This is a general principle of law that no act can be done by the strength of one's own hands but help of the law should be taken and the procedure which is prescribed for that act must be acted upon. In this case the petitioner has not obeyed any law regarding the dispossession of the opponent after the plaintiff lost his right and he himself went there and took possession.
The Board was further of the view that action for dispossession should have been taken according to Section 137 of Qanoon Ryotwari, extracted above.

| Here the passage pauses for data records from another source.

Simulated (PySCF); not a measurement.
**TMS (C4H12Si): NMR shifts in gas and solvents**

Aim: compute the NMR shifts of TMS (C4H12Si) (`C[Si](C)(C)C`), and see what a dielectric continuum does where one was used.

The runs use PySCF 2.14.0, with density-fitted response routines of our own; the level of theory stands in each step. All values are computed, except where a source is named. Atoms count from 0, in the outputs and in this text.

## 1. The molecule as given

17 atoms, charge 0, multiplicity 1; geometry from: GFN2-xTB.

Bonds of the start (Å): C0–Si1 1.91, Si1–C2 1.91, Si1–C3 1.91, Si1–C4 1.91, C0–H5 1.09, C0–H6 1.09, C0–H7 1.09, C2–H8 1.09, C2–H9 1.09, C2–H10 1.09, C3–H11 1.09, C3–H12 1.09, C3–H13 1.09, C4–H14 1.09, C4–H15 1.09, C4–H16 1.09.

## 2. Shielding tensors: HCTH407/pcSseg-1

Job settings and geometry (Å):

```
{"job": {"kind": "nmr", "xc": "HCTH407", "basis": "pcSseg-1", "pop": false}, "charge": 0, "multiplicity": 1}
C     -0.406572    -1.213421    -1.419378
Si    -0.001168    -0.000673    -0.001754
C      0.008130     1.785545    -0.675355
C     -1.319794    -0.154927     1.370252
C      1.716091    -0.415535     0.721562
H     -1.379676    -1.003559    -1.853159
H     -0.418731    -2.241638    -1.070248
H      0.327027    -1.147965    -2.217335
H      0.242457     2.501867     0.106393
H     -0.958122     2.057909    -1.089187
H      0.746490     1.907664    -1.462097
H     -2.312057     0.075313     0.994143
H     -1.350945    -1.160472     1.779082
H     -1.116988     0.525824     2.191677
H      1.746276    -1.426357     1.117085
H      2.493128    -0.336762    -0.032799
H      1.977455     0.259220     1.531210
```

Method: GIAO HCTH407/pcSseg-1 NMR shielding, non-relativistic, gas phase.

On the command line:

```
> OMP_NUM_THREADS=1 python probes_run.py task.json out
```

(7) It seems to us that on a true interpretation of the statutory provisions, extracted above, the Board of Revenue came to the correct conclusion, under Section 82(3) Qanoon Ryotwari, the right of a Khatedar is extinguished if the Khatedar keeps in arrears the land revenue of his khata but there is no automatic extinguishment of his right because Section 137 of Qanoon Ryotwari enables the Collector to accept arrears if the khatedar is a good payer (khushdehanda) and there are special reasons beyond his control for not paying the land revenue. The existence of the proviso instead of assisting the landlord's contentions assists the tenant's case because if the reasoning of the High Court is accepted to be correct, the proviso would become a dead letter for in every case where there are arrears of land revenue, the landlord would take possession forcibly without trying to recover land revenue under Section 137. Further Section 363 of Qanoon Ryotwari clearly provides for suits of the nature described in Section 326 of Qanoon Mal. When we turn to Section 326, it is very similar to Section 9 of the Specific Relief Act, 1877 and it seems to us that the words 'disturbed unlawfully' in Section 326 mean 'disturbed not in due course of law. 'Otherwise, there is no reason why a shorter period of limitation and summary 'procedure is provided in Section 326 while Section 325 provides a longer period of three years for a suit for possession.'
3. The learned Counsel for the respondent invites me to examine the question as to whether the plaintiff had any legal right to remain in possession of the premises in question. I do not think it is necessary for the purpose of the present appeal to examine that question. Whether or not the plaintiff has any such right, there is no manner of doubt in my mind, the plaintiff cannot be forcibly dispossessed by the defendant by takjpg the law in his own hands without recourse to the machinery provided by law.
4. Under the circumstances, the appeal must be allowed with costs throughout. The plaintiff's suit will be decreed and an injunction will issue restraining the defendant from dispossessing the plaintiff except by recourse to due porcess of law that is to say except under an order of a competent Court and except by executing such decree or order through the machinery of Court.